Registering an account would shoo me away too, but with PayPal and a study that showed this'll scare 75% of potential customers away, that mostly seems to be a thing of the past. Subscription lists in the EU have been greatly reduced by GDPR. Some still offend this, granted, but they are occuring less and less.

> "Will the checkout form work? Will it be secure? Will it be a single page, or will there be separate pages of shipping info, billing info, payment method, confirmation of sale, and receipt?"

The bureaucratic things you mention are governed by law here in Germany, so I needn't bother with that, for their (prolonged) existence presumes compliance. The technical security details are legit concerns in my opinion, too. OTOH, sticking to one merchant brings with it the risks of mono-cultures.
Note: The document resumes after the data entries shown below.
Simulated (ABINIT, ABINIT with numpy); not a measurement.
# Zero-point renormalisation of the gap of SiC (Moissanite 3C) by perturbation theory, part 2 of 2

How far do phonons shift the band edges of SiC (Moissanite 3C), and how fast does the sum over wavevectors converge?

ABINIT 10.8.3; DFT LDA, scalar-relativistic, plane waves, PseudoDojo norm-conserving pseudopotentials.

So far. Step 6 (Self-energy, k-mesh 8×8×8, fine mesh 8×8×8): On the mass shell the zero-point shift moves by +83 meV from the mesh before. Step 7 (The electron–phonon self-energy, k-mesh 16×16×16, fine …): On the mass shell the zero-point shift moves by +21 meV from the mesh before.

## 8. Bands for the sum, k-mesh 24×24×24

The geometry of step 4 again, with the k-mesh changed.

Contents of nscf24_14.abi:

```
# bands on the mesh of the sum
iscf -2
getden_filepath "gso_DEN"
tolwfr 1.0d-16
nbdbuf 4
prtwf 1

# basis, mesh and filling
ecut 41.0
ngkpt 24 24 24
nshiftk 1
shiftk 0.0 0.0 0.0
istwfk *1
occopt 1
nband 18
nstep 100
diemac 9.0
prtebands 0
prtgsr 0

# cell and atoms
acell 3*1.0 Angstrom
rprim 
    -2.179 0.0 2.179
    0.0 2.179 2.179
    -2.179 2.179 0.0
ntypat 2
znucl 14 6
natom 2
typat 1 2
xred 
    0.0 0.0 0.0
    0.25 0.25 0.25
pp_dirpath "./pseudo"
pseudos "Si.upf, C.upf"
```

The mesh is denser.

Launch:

> "Will any of those pages be broken, forcing me to start over?"

Come on.

> "When will it show up? I'm not even so impatient that I need the "two day thing" (I usually pick a later date for a $1 Amazon digital credit anyway), but, when? There are nearly never estimates, and about half the remaining MIGHT send a tracking number later."

I usually can plan such purchases in advance, that a delay of even a week doesn't bother me. Parcel delivery services in Germany rarely require more than 5 working days for national shipments.

> "Other things crop up, but basically there's countless little things that can go wrong and you if you pick Amazon they _all_ go away. "

For this, I appear to have eBay. I feel they grant more autonomy to the merchant, which I believe to be actually better for the customer in the long-run. Amazon feels closer to the customer, but such a customer strategy runs the risk of a bait-and-switch to the disadvantage of the customer, once their monopoly solidifies.

1 comments

"Come on" what? It happens all the time.

You just countered my list with a list of "this usually doesn't happen" responses. But sometimes they do, and it adds up. And don't get me started on eBay, where about 15% of stuff I've bought has gotten lost somewhere in the void.

When I stopped using Amazon two years ago I started using ebay almost exclusively. I've never received the wrong item or have had things gotten lost. Maybe I'm just lucky.

Even if thats the case, I would rather have an item get lost and wait for it to get reshipped than my experience with Amazon mailing me the wrong product and then waiting to mail it back, get a refund, and then order the right product.

When I'm on a site who's checkout doesn't complete, I spent a minute looking for another seller and buy it from them. I would rather use a minute looking somewhere else then waiting a few days because I have to return the wrong product to Amazon.

"I might be mildly inconvenienced so it's 100% necessary for me to support a company that abuses its workers, sorry guys :/"
Can you help me understand how you know the other companies are better?

There's no denying that Amazon is known for being not great to workers, especially warehouse staff who are hired as contractors. But long before Amazon existed I did temp factory and warehouse work for a couple of summers. I promise you that also varied from miserable to criminal. I have no reason to think a random vendor is better than Amazon here.

Reasonable people could differ, but my current thinking is I'm better off pressuring Amazon, who at least has a brand they care about, than to swap to whatever anonymous company is doing US fulfillment for a random Chinese manufacturer.

The arguments for ways other companies are better work both in and out of favor for them. Conversely, centralizing it (Amazon becomes a monopoly) also works both ways: It's possible worker conditions can be better or worse compared to the average standard, but with greater number of them in a single go.

Thus the counter-argument, for me at least, stands out, which is less volatility from a decentralized market, however, if a centralized market would turn out to have better employee conditions, then this reduced volatility would in turn work against other companies as an argument, and so we're back at square one.

History tells us that monopolies tend to ...treat their employees badly? I don't know and I think it depends on the company and market it serves, but my gut-feeling says yes and so, to me, less volatility sounds like the sanest gut-decision I can make.

It's up to each and everyone for themselves to decide, I guess.

I don't like it. I also don't have time to run all over town (or web) trying to find a highly specific bicycle seat post, or go to every sporting goods store to get the one brand of bouldering chalk I like, or every housewares store shopping for the specific coffee grinder that will fit in my 300sq-foot apartment.

Maybe I should go Thoreau and live in a cabin, but until then I'm very busy. I do a lot of other things to adapt my life to try and improve the general world, but ecommerce habits just isn't making the cut yet.